In 1860s Cambridgeshire, England, a girl named Elizabeth Bangle gave her cousin a beautiful tapestry. In 2017 Australia, the long-lost descendants of these two cousins reconnected — and the tapestry found its new, rightful home — thanks to some determined family history research and a call-out in Inside History. Christine Marshall Cox reports.
Imagine my surprise before Christmas last year when I noticed a familiar surname, Bangle, while browsing through a back issue of Inside History at the library. I had not seen the surname in print before yet it was a name well known to me – and coincidentally it was the first time I had read Inside History.
Sisters Pam and Wendy Valentine authored The Story of John HOLMES and Sarah BANGLE, Cambridge and were selling copies, providing an email contact in Inside History (issue 34, May-June 2016). My knowledge of the name Bangle came through stories my English mother told me of her family’s lives in Cambridgeshire.
I emailed Pam and Wendy enquiring if their Sarah Bangle (1829–1897) was in any way related to Elizabeth Bangle of Hauxton, Cambridge (1845–1935), of whom my mother had spoken. Pam replied that she had researched her papers and had established a link showing they were second cousins once removed. Amazing!

In 1857 my maternal great-grandmother Emma Whybrow of Hauxton married Arthur Cambridge of Barrington and set up a bakery around the corner from Emma’s family who were in High Street Hauxton. Four years later Emma was given a tapestry which depicts two young women talking with an older woman along a country path, worked by her cousin ‘Elizabeth Bangle aged sixteen, 1861’.
Elizabeth Bangle, it was said, was gentry, which my great-grandmother was not and accordingly the tapestry was highly regarded by the family. My mother Patricia Marshall subsequently inherited the tapestry and had it shipped to her from Foxton to Canberra, Australia. In turn I inherited the tapestry and hung it in my study at home in Canberra.
No wonder the surname Bangle rang a bell.
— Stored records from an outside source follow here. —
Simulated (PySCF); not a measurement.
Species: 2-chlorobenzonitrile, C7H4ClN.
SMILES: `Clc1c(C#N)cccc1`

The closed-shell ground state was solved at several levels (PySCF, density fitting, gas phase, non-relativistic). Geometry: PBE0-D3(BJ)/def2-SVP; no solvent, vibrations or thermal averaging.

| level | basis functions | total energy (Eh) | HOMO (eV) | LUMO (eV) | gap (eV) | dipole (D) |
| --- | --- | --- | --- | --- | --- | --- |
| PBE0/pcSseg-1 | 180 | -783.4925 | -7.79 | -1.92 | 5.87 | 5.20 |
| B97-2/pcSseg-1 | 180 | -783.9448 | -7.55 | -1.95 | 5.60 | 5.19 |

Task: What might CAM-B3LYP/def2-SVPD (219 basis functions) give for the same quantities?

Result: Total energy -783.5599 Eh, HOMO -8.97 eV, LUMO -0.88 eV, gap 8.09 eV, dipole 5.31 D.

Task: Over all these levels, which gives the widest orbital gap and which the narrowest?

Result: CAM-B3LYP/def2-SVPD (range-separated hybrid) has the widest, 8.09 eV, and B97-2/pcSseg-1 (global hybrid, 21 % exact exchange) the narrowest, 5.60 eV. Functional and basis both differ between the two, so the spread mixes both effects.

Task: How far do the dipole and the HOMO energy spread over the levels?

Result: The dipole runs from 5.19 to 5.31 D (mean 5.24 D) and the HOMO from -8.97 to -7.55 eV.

Because of my interest in family history and wish to preserve the tapestry for future generations, I was conscious that its relevance in our family would soon be lost. After talking it through with my daughter Roslyn Cambridge Lemon, we decided to return the tapestry to Elizabeth Bangle’s descendants in Australia. Needless to say, Pam and Wendy were delighted!
On 29 January 2017 Pam was presented with the conservation framed tapestry (in good condition and colour) at my home in Canberra. In return Pam presented me with an annotated copy of The Story of John HOLMES and Sarah BANGLE, Cambridge.
The notation reads:
To Christine & Roslyn,
In appreciation for the wonderful gift
of Elizabeth Bangle’s (our Sarah’s second cousin
once removed) 1861 tapestry.
We will treasure it.
Sincerely, Pam & Wendy Valentine 29 Jan 2017.

29 January 2017. Image courtesy Christine Marshall Cox, taken by Glen op den Brouw.
The perfect home for the 1861 Elizabeth Bangle tapestry had been found — all because of Inside History, coincidence and accurate research. The tapestry now appropriately hangs in Pam’s home together with an embroidered family tree she created giving the names of her nine grandchildren: ‘Nana Pam’s Favourite Tree’.
Incidentally, when I was a little girl my grandmother, Florence Cleal of Foxton, sent me a blue enamelled silver bangle and later as a teenager, a gold plated bangle – presumably in memory of the Bangle family connection which in turn would have reminded my mother of those family stories related to her over the years.
My daughter Roz now has both bangles in her possession, perhaps waiting for her own granddaughters.